Huk-El (Horace Mann), Thursday, 10 June 2004 18:38 (twenty-one years ago)

Ray Charles, master of music who combined blues, gospel, country, dies at 73
BEVERLY HILLS, Calif. (AP) — Ray Charles, the Grammy-winning crooner who blended gospel and blues in such crowd-pleasers as What’d I Say and heartfelt ballads like Georgia on My Mind, died Thursday, a spokesman said. He was 73.
Charles died surrounded by family and friends, said spokesman Jerry Digney.

Huk-El (Horace Mann), Thursday, 10 June 2004 18:40 (twenty-one years ago)

goddammit!

hstencil (hstencil), Thursday, 10 June 2004 18:42 (twenty-one years ago)

Yeah, that fucking sucks.

Naive Teen Idol (Naive Teen Idol), Thursday, 10 June 2004 18:44 (twenty-one years ago)

You're kidding. This is insane.

Broheems (diamond), Thursday, 10 June 2004 18:44 (twenty-one years ago)

oops, I cross-posted (cross-threaded?). Oh well. He deserves two threads. But like I said on the other one, he deserves a national week of mourning a lot more than our ex-president.

spittle (spittle), Thursday, 10 June 2004 18:45 (twenty-one years ago)

not really that insane, or unexpected, but a bummer nonetheless.

hstencil (hstencil), Thursday, 10 June 2004 18:46 (twenty-one years ago)

v sad. RIP

kephm, Thursday, 10 June 2004 18:46 (twenty-one years ago)

oh shit

de, Thursday, 10 June 2004 18:46 (twenty-one years ago)

:cries

Johnny Fever (johnny fever), Thursday, 10 June 2004 18:47 (twenty-one years ago)

let the duplicate threads begin!

yay!, Thursday, 10 June 2004 18:48 (twenty-one years ago)

Google news is confirming.

BEVERLY HILLS, Calif. (AP) Ray Charles, the Grammy-winning crooner who blended gospel and blues in such crowd-pleasers as "What'd I Say" and heartfelt ballads like "Georgia on My Mind," died Thursday, a spokesman said. He was 73.

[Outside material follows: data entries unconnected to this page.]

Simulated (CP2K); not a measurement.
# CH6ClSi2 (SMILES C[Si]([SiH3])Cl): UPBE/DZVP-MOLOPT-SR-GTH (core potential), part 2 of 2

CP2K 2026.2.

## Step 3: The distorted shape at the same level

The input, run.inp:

Charles died at his Beverly Hills home surrounded by family and friends, said spokesman Jerry Digney.

Charles last public appearance was alongside Clint Eastwood on April 30, when the city of Los Angeles designated the singer's studios, built 40 years ago in central Los Angeles, as a historic landmark.

Blind by age 7 and an orphan at 15, Charles spent his life shattering any notion of musical boundaries and defying easy definition. A gifted pianist and saxophonist, he dabbled in country, jazz, big band and blues, and put his stamp on it all with a deep, warm voice roughened by heartbreak from a hardscrabble childhood in the segregated South.

"His sound was stunning -- it was the blues, it was R&B, it was gospel, it was swing -- it was all the stuff I was listening to before that but rolled into one amazing, soulful thing," singer Van Morrison told Rolling Stone magazine in April.

Charles won nine of his 12 Grammy Awards between 1960 and 1966, including the best R&B recording three consecutive years ("Hit the Road Jack," "I Can't Stop Loving You" and "Busted").

His versions of other songs are also well known, including "Makin' Whoopee" and a stirring "America the Beautiful." Hoagy Carmichael and Stuart Gorrell wrote "Georgia on My Mind" in 1931 but it didn't become Georgia's official state song until 1979, long after Charles turned it into an American standard.

Dom Passantino (Dom Passantino), Thursday, 10 June 2004 18:48 (twenty-one years ago)

stence - was more referring to the clusterfuck of recent deaths.

Broheems (diamond), Thursday, 10 June 2004 18:48 (twenty-one years ago)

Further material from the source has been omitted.